HARARE – Zimbabwe’s fuel prices have fallen sharply from the highs recorded earlier this year, as the reopening of the Strait of Hormuz continues to ease pressure on global oil markets following months of Middle East conflict.
The Zimbabwe Energy Regulatory Authority (ZERA) on Wednesday announced a reduction in petroleum prices effective July 8, with diesel dropping by 12 cents and petrol easing by five cents per litre.
Diesel 50 now retails at US$1.87 per litre, down from US$1.99, while blend is now pegged at US$1.93 per litre, down from US$1.98 under the previous schedule of June 19.
In local currency, diesel is priced at ZWG50.37 per litre and blend at ZWG51.83 per litre.
The reductions mark a steep decline from prices recorded in early April, when diesel peaked at US$2.11 per litre and blend at US$2.23 per litre, among the highest levels in Africa.

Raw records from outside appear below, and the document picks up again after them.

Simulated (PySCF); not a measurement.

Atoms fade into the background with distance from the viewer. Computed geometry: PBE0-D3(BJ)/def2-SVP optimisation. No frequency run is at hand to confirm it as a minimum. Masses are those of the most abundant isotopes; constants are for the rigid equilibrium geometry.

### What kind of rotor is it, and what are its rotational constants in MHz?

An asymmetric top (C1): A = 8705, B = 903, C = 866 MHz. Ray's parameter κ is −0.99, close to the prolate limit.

At the time, ZERA said cost pressures were being driven by conflict in the Middle East that had pushed the FOB price of diesel up by 33.16 percent and petrol by 5.96 percent since the previous review, forcing the regulator onto a two-week review cycle to avoid shortages and arbitrage.
ZERA said then that without government intervention, including the removal of all taxes and levies on diesel, the price of diesel would have been US$2.65 per litre. Prices had climbed even further from the US$1.52 per litre for diesel and US$1.56 per litre for blend recorded as recently as February.
The Middle East conflict, which began in late February 2026 when the United States and Israel launched strikes on Iran, triggered Iran’s near-total closure of the Strait of Hormuz, the narrow waterway through which about a fifth of global oil and liquefied natural gas trade normally passes.
The closure cut global oil supply by an estimated 14 million barrels a day at its height and pushed Brent crude above US$100 a barrel for the first time in four years, touching a peak of around US$126 a barrel in March, according to industry reports.
A memorandum of understanding signed by the United States and Iran in June, following weeks of negotiations, set out terms for the strait’s reopening without tolls for at least 60 days. Although the process has been marked by intermittent flare-ups, including fresh US and Iranian strikes in late June that briefly pushed prices back up, shipping data has shown a steady recovery in tanker traffic through the strait since.
Some analysts have since warned of the opposite problem, a potential oil glut, as supply resumes faster than demand – particularly from China – can absorb it.
Zimbabwe has moved in step with the changing fuel landscape by raising its ethanol blending ratio to E20, up from the E5 blend used as recently as April.
ZERA had indicated in April that petrol prices were expected to ease with the commencement of local ethanol production, noting that raising the blending mandate to E20 would lower the petrol price by around 18 cents.